CHENNAI: Textbooks may make history seem like a fixed, unchanging list of names, events and dates. But truth be told, our knowledge of history is never quite that exact or thorough. Yes, there are many things that we are certain of beyond a reasonable doubt, and those are the bits that usually make it to the textbooks; but they are not always the whole story.
Consider the case of T E Lawrence, or ‘Lawrence of Arabia’ as he was known. He earned this title because of his extensive liaison work between the British Army and the people of the Middle East, during World War I.
Co-opted by British Army intelligence, he wound up fighting alongside Arab troops against the Ottoman Empire. Coupled with his archaeological interests, a deep knowledge of Arab culture and the ability to fit in and be accepted by the locals, this made him a powerful asset for the British Empire.
His career after the war was less dramatic — he tried to join the Royal Air Force, and succeeded after initially being rebuffed. He was posted to India, but had to return to Britain when his reputation as an intelligence officer resulted in repeated rumours that he was a spy. He pursued a keen interest in high-speed vehicles, including motorboats and motorcycles. It was this passion for motorcycle-riding that proved fatal, and he died as a result of injuries sustained in a motorcycle crash in 1935, just a few months after leaving military service.

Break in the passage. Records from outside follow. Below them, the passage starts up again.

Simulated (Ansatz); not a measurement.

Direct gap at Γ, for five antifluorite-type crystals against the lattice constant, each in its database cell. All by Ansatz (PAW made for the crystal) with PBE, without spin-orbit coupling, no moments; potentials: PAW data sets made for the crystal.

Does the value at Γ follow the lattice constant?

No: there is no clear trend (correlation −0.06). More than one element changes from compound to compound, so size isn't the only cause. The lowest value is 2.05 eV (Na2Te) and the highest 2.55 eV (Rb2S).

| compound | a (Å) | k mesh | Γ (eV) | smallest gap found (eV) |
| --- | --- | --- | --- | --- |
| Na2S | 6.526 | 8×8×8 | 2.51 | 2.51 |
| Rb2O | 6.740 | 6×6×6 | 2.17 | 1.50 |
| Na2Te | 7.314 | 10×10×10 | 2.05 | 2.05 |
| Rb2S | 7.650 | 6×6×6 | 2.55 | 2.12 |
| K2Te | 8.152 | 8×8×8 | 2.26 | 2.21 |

What is less well known is that Lawrence was suspected of sympathising with the Arab cause to the extent that he was appalled at how Britain was treating the people of Mesopotamia — now known as Iraq — and other Arab countries. As a matter of fact, many of the British policies for this region, along with the policies of other European powers, especially in light of the oil reserves discovered there, can be seen as laying the foundation for the continuing turmoil in that unfortunate part of the world.
There’s something missing here, though, isn’t there? Such a brilliant man, such an abrupt and pointless death at just 46. Such a dynamic, brilliant and respected man would surely have had a vital role to play in the Second World War, just around the corner. Is there more to his death than we have been told by the history books?
This is how Yves Sente, writer of the Blake and Mortimer adventure series, begins his The Oath of the Five Lords. Working between the gaps of history, he has imagined a conspiracy by British intelligence, spurred by the existence of a manuscript in which Lawrence criticised British policy in the Middle East in great detail.
The heroes of the series are Captain Francis Blake of military intelligence, and his friend Phillip Mortimer, a leading scientist with interests in a range of disciplines apart from science.
When Mortimer is called to address the students at Oxford University, he becomes involved in investigating a series of mysterious thefts at the Ashmolean Museum, a museum with an extensive and eclectic collection, amassed over 300 years.
The thefts seem to focus on only specific items, and not on the most valuable items in the museum. They are carried out so well that an inside hand is suspected. When Blake hears of the robberies, he is inexplicably worried and gets involved in the investigation. This is followed by the sudden death of his old friends at intelligence, and it soon becomes obvious that he and his friends have something to do with all this. Many exciting revelations lie ahead, including the role Blake may have played in Lawrence’s life.
It’s a thrilling story, though I prefer it when the Blake and Mortimer series takes a break from its usual concepts of science fiction to focus on a more mundane adventure like this, or in The Francis Blake Affair.
Best of all, it shows how fascinating history is — with both the things that we do know and the unknown spaces between them.